They have left our area for other fields and most of them I feel sure would like to come back. But the most important result of this is that we presently have approximately 20,000 people, mostly men in our unemployed rolls. When these figures were finally driven home to the leadership in our community, this leadership determined to do something about it.

We had seen our neighboring cities of Scranton and Hazleton slowly drying up and the effort that both were making to bring other industry into their areas and to diversify their economy. But we in Wilkes-Barre had closed our eyes saying in effect, "It cannot happen here." But suddenly it did, and we have been trying to do something about it. Like most communities while things were going okay, no one bothered to prepare for adverse conditions. Now, with the 1950 census figures in front of us and our unemployment increasing as men were continually laid off in the coal industry, we faced reality and something had to be done.

A small group met and agreed to hold a series of 10 meetings inviting 10 different leaders in every field: business, labor, banking, church, education, practically every facet of our town was brought into this

group.

The startling facts were laid before them and from these meetings was organized what we call the Committee of 100, which actually now comprises about 250 men and women.

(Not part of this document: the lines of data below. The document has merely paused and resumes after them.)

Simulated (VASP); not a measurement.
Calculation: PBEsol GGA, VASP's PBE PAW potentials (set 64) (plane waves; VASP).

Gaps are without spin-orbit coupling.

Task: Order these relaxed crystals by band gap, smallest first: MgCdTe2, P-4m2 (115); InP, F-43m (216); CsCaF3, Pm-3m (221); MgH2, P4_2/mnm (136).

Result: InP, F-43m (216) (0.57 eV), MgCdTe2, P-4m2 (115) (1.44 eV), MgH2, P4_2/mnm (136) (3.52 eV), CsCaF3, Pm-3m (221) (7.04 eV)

I was drafted to head this group. I accepted but only after each person who had agreed to serve on this commission had signed of his own free will in the privacies of his home or his office with no one to urge him or to stand over him to get his signature on this pledge. They signed the pledge which reads pretty much as follows:

"I hereby pledge to my community to give of my time and my talents and my resources as called upon by the chairman."

In effect, every one of our 250 people who have shown leadership in one field or another, signed a blank check to serve in any capacity as called upon and most importantly, to give of their resources as called

upon.

I am very happy to tell you that this pledge has been kept almost 100 percent as given. We have raised $14 million in free gifts in the past 5 years, which means we have made a start on solving our problems but we have a long, hard road ahead.

I think I should point out that topographically we have more than ordinary handicaps. Hemmed in by the mountains and the valley, we have no large vacant tracts of land and what we have is mostly undermined and this creates problems to any new industry. It was obvious that if we were to induce new industry to locate in our area, we would of necessity have to acquire large acreage in the mountain area immediately adjacent to our comunity. This we were able to do.

A large plot of approximately 1,500 acres serviced by railroads was acquired. We then, of necessity, had to persuade our public utilities, principally power and water companies, to make huge investments to make these services available. We had to bring roads into the area, and have to date, in our Crestwood Industrial Park, located three large plants. When the last one is completed, we will have created here in the park over 2,000 jobs.

I might add that we are quite sure that we have 2 other and possibly 3 excellent prospects for additional plants in our industrial park.

The total value of the buildings either built or acquired by the fund is $15,820,000. The total number of jobs created so far is 6,913. The total payroll dollars created by the fund is $17,710,000 annually. You will remember that I said our forefathers had not given much thought to the future. Our inheritance, instead, has been many problems which other communities with more foresight had already solved. One of our greatest of which was the creation of 32 communities instead of 1 large one.

I would like to quote from a report done by the Department of Commerce which in one section faces the breadth of the Wilkes-Barre economic labor program, is further indicated by the considerable work that has been done by the committee of one hundred to energize and guide the smaller towns of the valley.

Their integration into the economic rehabilitation efforts of the area is recognized as a first essential.

This is a very delicate business and should be done in the most diplomatic way possible. It takes a variety of forms. For example, the political science department of our college, Wilkes College, each year conducts a 10-session seminar for smaller town officials and issues periodic bulletins on the problems facing the area. The community chest and several small industrial development funds of some of the smaller places have been integrated with those of the city of WilkesBarre.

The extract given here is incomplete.